Staying third party enforcement in the context of pre-bankruptcy rehabilitation
Pursuant to Article 103 par. 1a GBC, as currently introduced, a stay of individual creditor enforcement action may be automatically granted by the bankruptcy court under the condition that creditors representing at least 30% of the total value of the outstanding claims against the debtor, including 20% of the secured claims, proceed to a formal statement to the bankruptcy court that they participate in the negotiations for the conclusion of a rehabilitation agreement. In such case and provided that the bankruptcy court deems that the plan has a reasonable prospect of being implemented and preventing insolvency of the debtor, a stay limited to a period not exceeding four months would be granted, enabling the debtor to resist the piecemeal dismemberment of his business during the pendency of rehabilitation negotiations. A renewal could be available only on the debtor providing evidence of progress in the negotiations and subject to a maximum total duration of twelve months. An automatic stay suspending the right of the creditors to enforce a claim against the debtor shall also be granted in case of an agreement already reached with the requested majority of the creditors and brought to the bankruptcy court solely for ratification (pre-packed agreement). To be noted that, until the current amendment, staying enforcement was possible only via an injunction order.

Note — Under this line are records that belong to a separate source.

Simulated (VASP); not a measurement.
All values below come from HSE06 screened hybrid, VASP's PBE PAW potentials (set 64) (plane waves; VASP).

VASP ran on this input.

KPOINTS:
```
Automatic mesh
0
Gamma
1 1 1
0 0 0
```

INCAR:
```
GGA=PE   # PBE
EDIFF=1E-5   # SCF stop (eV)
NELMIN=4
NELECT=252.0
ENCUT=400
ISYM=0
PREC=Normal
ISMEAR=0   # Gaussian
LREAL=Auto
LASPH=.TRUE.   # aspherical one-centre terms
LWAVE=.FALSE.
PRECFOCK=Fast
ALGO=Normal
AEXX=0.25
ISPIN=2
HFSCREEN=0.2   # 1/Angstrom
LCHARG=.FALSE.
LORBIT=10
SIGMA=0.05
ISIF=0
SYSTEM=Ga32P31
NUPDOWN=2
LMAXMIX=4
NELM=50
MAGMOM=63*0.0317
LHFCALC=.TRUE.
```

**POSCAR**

Introducing a new ratification pattern for rehabilitation agreements
As to the ratification of the agreement by the court, a new paragraph 2a is added to Article 106ζ (106 f) GBC, according to which the bankruptcy court is no longer tasked with assessing the sustainability of the rehabilitation plan and deeming the likelihood of its success, before ratifying the rehabilitation agreement between the debtor and its creditors. Additional requirements for this purpose are now that (i) a notification of the agreement to the dissenting (non-approving, albeit bound) creditors has taken place and (ii) the agreement itself includes a detailed record of the identity of all creditors and an explicit statement of the contracting creditors that they agree with the plan provisions. In this way, the legislator pushes towards simplification of the ratification process and alleviation of court overload by facilitating a quick ratification of the rehabilitation agreement depending mainly on the objective criterion of the actual consent of the contracting creditors.
Streamlining special liquidation proceedings
Pursuant to Article 106ια (106 k) GBC, as amended, the proceedings of the “special liquidation” are modernised with a view to being more attractive to debtors and their creditors by facilitating a quick auction of the distressed debtor’s business. By way of background, the “special liquidation” proceedings are not regular liquidation proceedings but a stand-alone restructuring model aiming primarily at transferring the business as a whole to third parties and thus preserving the value of the financially distressed debtor. To this end, a liquidator is being appointed by the court to continue the debtor’s business as a going concern and conduct a public auction for its transfer to the highest bidder. Some of the most remarkable amendments thereon are the following:
- To ensure the necessity of the opening of such proceedings, the latter can be requested either by the debtor, as long as it has ceased payments in a general and durable manner, or by creditors representing at least 20% of total value of the claims against the debtor
- To enhance expediency, the court hearing takes place within twenty days from the filing of the application and the court decision is issued within one month from the above hearing
- For the same reason, it is no longer required as a condition of validity of the court application to present a creditworthy investor interested in purchasing the debtor’s business
- To avoid possible abuses and time delay, interventions by third parties aiming to block the progress of the procedure and finally prevent the transfer of the business shall be filed only by creditors representing at least 60% of the total value of the claims including 40% of the value of secured claims
- To enhance the prospects of success, the opening of the “special liquidation” proceedings brings also the benefit of an automatic stay on creditor enforcement actions during the whole special liquidation process
It is obvious that the “special liquidation” proceedings of Article 106ια (106 k) GBC is a good alternative to reorganising a financially distressed debtor, since it allows for the sale of the business on a going concern basis to a new owner in an auction without the need for bargaining with stakeholders to secure a restructuring of liabilities. In times of crisis, however, illiquid markets may create the risk of sales on a break-up basis (“fire sale” prices), producing a result equivalent to liquidation.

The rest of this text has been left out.